In sum, an index is a kind of a collection of pre-made searches: rather than diving headlong and unawares into a search oval’s do-it-yourself void, an index presents would-be searchers with an already assembled, alphabetized list of the 500 or so most common query items. (Microsoft’s effort to brand Bing as a “decision engine” offers an apt analogy; index is to search as a decision engine is to a search engine.) Speaking of search: of course, the standard ebook search oval has its role in the world of digital books. But for the kinds of guided lookup missions listed above, it’s a poor substitute for an index.

In an age of info abundance, books that give readers more efficient ways to access what they need are books that are going to sell better.

So why, then, do the vast majority of ebooks today come without indexes? First, implementation challenges. A reader’s ability to adjust font size plays havoc with page references. Where, for example, in an ebook should these index entries…

Castro, Fidel

bear wrestling stories, 98

beard grooming tips, 62

…point to? At certain font sizes, those hyperlinked numbers might lead exactly where you want to go. Or you might have to page ahead—or back—a click or three to find it. Which direction? That way: <=>. Factor in varying screen sizes and you’re halfway up the indexer’s version of the Tower of Babel. Compounding matters, Adobe’s popular InDesign software strips out all the index markers when it creates an ePub file. HTML anchor points can be manually inserted in the ePub file but that’s time consuming. Given the extra time and money required to build an index that may frustrate as often as it satisfies, no wonder most publishers, when asked about indexes, point to search as a decent substitute.

It’s not. And worse: the absence of an index deepens reader prejudice regarding the value of ebooks. I don’t think it’s unfair to say that books that do less are worth less. It doesn’t have to be that way.

Not only can an ebook’s index match the utility of its print counterpart, it can improve upon shortcomings we’ve all learned to deal with. (Things like unindexed terms; having to traipse back and forth between index entry and target; and disorientation—that confusion you feel when landing amidst a long list of sub-entries, and you’re left trying to figure out where you are in the overall A-Z path.)

A well designed digital index, in sum, can be a key part of instrumenting smarter books, ones that help readers find and retrieve information more efficiently.

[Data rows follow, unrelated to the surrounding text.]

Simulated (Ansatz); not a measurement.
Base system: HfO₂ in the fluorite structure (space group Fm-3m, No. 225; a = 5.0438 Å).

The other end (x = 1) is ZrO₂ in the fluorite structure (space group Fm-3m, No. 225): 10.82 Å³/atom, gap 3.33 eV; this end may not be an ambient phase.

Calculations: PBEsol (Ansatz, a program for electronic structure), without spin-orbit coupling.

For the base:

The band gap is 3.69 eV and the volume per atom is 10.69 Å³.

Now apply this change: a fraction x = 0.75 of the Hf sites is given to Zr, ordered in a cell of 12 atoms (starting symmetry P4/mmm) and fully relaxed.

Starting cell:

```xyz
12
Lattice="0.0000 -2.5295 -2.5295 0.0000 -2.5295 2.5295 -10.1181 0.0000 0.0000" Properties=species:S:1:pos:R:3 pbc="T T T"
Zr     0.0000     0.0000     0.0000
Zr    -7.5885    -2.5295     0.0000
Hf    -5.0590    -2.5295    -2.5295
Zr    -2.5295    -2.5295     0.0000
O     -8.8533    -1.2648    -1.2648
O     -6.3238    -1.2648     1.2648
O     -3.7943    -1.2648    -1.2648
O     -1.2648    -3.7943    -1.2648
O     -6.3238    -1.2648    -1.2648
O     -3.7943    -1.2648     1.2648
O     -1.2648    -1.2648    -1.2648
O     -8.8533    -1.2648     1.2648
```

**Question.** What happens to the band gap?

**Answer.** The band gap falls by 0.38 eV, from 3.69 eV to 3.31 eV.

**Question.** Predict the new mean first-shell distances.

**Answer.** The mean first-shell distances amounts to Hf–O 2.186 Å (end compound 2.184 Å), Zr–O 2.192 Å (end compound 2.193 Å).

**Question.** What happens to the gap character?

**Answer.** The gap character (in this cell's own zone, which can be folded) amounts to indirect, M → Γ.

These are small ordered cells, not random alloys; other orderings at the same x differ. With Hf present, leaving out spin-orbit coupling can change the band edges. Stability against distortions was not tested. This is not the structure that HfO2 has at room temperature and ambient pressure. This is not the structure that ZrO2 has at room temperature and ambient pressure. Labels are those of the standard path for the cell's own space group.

Alas, for the immediate future, indexes won’t likely be appearing in most ebooks on the main e-reading systems—Kindle, Nook, iBooks and so on. That’s because the companies behind these platforms haven’t programmed their reading software in a way that would make indexes easy—or at least easier—to implement. Amazon comes closest. Those page numbers you now see on some Kindle books appear thanks to the so-called “page list” data that many publishers provide—essentially lists correlating ebook location with pages in a print book. That data could, in theory, be used to automate the implementation of indexes and make them more accurate.

And yet even if the wonkery gods cooperate and, say, the Nook app sprouts an index button, victory, at least in the eye of index enthusiasts, won’t be at hand. The real opportunity lies in moving beyond thinking how to program ebooks to recreate page-based approaches to indexing. That is, book designers, indexers, publishers, and e-reading system manufacturers need to think deeply about that fundamental question I raised earlier—why do readers turn to the index?—and then pair those answers with the ways in which screen-based publications can service that need.

The answer surely won’t lie in simply taking a digital snapshot of a print index and turning each entry into a hyperlink. Instead, I suspect we’ll soon discover how search tools and indexes can work in partnership, passing queries from one to the other as different readers arrive with different questions. Some of these may be quite precise—where’s the first place that mitosis is defined?—and thus lend themselves well to a keyboard-based (or even spoken) lookup. Other searches that begin with broader questions—what does Tom Friedman’s book Hot, Flat, and Crowded have to say about the topic of agriculture—may benefit from the suggestive guidance that an index often provides.

Let me wrap up with a quick tour of my own vision for Index 2.0. The first question I tackled is: where do you put it? I think two places make sense. First, in the Go To menu which many readers consult when they want to navigate to specific sections in a book.

An ebook app's Go To menu with an option to visit the index

And I also think anyone who’s tapped, say, the Kindle app’s search icon (the magnifier glass shown in the previous drawing) is also someone who potentially might want the help of an index. But it depends; so why not let them decide?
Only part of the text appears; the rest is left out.